Determining the Docker registries, namespaces and images you most depend on

How news of the Docker Free Tier being sunset in March 2023 led to organisations wanting to understand their dependence on different namespaces or images on the public Docker Hub.

(Note: adapted from the blog post Working out which Docker namespaces and images you most depend on)

Related read: Case study: Determining how the Docker Free Tier sunset affects you.

Context

Similar to the situation noted in Case study: Determining how the Docker Free Tier sunset affects you, every company I've worked at has at one point wondered "who's using Docker images that aren't internally hosted?"

It can be useful to understand where you've got uses of Docker images from external sources - for instance Amazon's public Elastic Container Registry (ECR) or produced by GitHub or GitLab repositories and stored on their respective container registries - or through various internal container registries.

Understanding whether there are any namespaces you heavily use - for instance if internal.registry/java is now deprecated, and you want to move folks to internal.registry/jvm - can be convenient to know.

It can also be of note to see if there are Docker images that are heavily depended on, especially if they're not internally managed and could be a good opportunity to build an internally built alternative.

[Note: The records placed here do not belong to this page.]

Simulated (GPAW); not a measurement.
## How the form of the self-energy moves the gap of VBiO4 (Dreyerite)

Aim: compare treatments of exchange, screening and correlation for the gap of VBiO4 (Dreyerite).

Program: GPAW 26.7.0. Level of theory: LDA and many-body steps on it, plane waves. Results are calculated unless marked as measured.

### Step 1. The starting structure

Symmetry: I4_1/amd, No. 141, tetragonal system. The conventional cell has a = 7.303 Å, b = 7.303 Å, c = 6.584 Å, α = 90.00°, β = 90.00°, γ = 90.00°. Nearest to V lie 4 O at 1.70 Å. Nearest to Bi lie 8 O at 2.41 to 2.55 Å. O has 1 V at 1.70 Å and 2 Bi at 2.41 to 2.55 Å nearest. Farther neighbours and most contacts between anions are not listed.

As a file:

Additionally, as part of these checks, you can discover if there are uses of non-approved images, for instance if there is an (unenforced) requirement for production services to use internally-hosted-or-proxied images.

Problem

Data

Let's say that we have the following data in the renovate table:

platform organisation repo package_name version current_version package_manager package_file_path datasource dep_types
gitlab technottingham Hack24-API mongo 3.4.3 3.4.3 docker-compose docker-compose.yml docker []
gitlab jamietanna annadodson monachus/hugo gitlabci .gitlab-ci.yml docker ["image"]
github co-cddo api-catalogue ruby 3.3.0-alpine 3.3.0-alpine dockerfile Dockerfile docker ["final"]
github elastic beats busybox docker-compose .ci/jobs/docker-compose.yml docker []
github incident-io catalog-importer alpine 20230329 20230329 dockerfile Dockerfile docker ["final"]
github thechangelog changelog.com ghcr.io/thechangelog/changelog-runtime elixir-v1.14.5-erlang-v26.2-nodejs-v20.10.0 docker-compose .devcontainer/docker-compose.yml docker []
github cloud-custodian cloud-custodian cloudcustodian/c7n latest helm-values tools/ops/azure/container-host/chart/values.yaml docker []
github hashicorp consul docker.mirror.hashicorp.services/alpine 3.18 3.18 dockerfile Dockerfile docker ["stage"]
gitlab jamietanna content-negotiation openjdk 11 11 gitlabci .gitlab-ci.yml docker ["image"]
gitlab jamietanna content-negotiation-go golang 1.18 1.18 gitlabci .gitlab-ci.yml docker ["image"]
gitlab jamietanna cucumber-reporting-plugin openjdk 11 11 gitlabci .gitlab-ci.yml docker ["image"]
github wiremock wiremock-graphql-extension maven 3.6.3-jdk-11-slim 3.6.3-jdk-11-slim dockerfile wiremock-graphql-extension/Dockerfile docker ["stage"]

(Note: this is a subset of the available data)

Query

The dmd CLI has an inbuilt query that produced the following output:

$ dmd report mostPopularDockerImages --db dmd.db
Renovate
+----------------------------------+-----+
| REGISTRY                         |   # |
+----------------------------------+-----+
| docker.io                        | 651 |
| ghcr.io                          |  24 |
| docker.mirror.hashicorp.services |  20 |
| gcr.io                           |  19 |
| docker.elastic.co                |  17 |
| public.ecr.aws                   |  12 |
| registry1.dsop.io                |  11 |
| mcr.microsoft.com                |   8 |
| registry.gitlab.com              |   8 |
| registry.access.redhat.com       |   3 |
| quay.io                          |   3 |
| registry1.dso.mil                |   2 |
+----------------------------------+-----+
+----------------------------------+-----+
| NAMESPACE                        |   # |
+----------------------------------+-----+
| library                          | 499 |
| ghcr.io/gravitational            |  18 |
| dockersamples                    |  12 |
| gcr.io/distroless                |  11 |
| public.ecr.aws/gravitational     |  10 |
| registry1.dsop.io/redhat/ubi     |  10 |
| docker.mirror.hashicorp.services |  10 |
| wiremock                         |   8 |
| docker                           |   8 |
| docker.elastic.co/elasticsearch  |   7 |
| cimg                             |   6 |
| hashicorpdev                     |   6 |
+----------------------------------+-----+
+---------+----+
| IMAGE   |  # |
+---------+----+
| alpine  | 57 |
| golang  | 53 |
| node    | 40 |
| docker  | 38 |
| python  | 25 |
| nginx   | 24 |
| ruby    | 23 |
| debian  | 22 |
| ubuntu  | 22 |
| redis   | 20 |
| openjdk | 18 |
| busybox | 14 |
+---------+----+

Note that this isn't straightforward to do with an SQL statement on its own.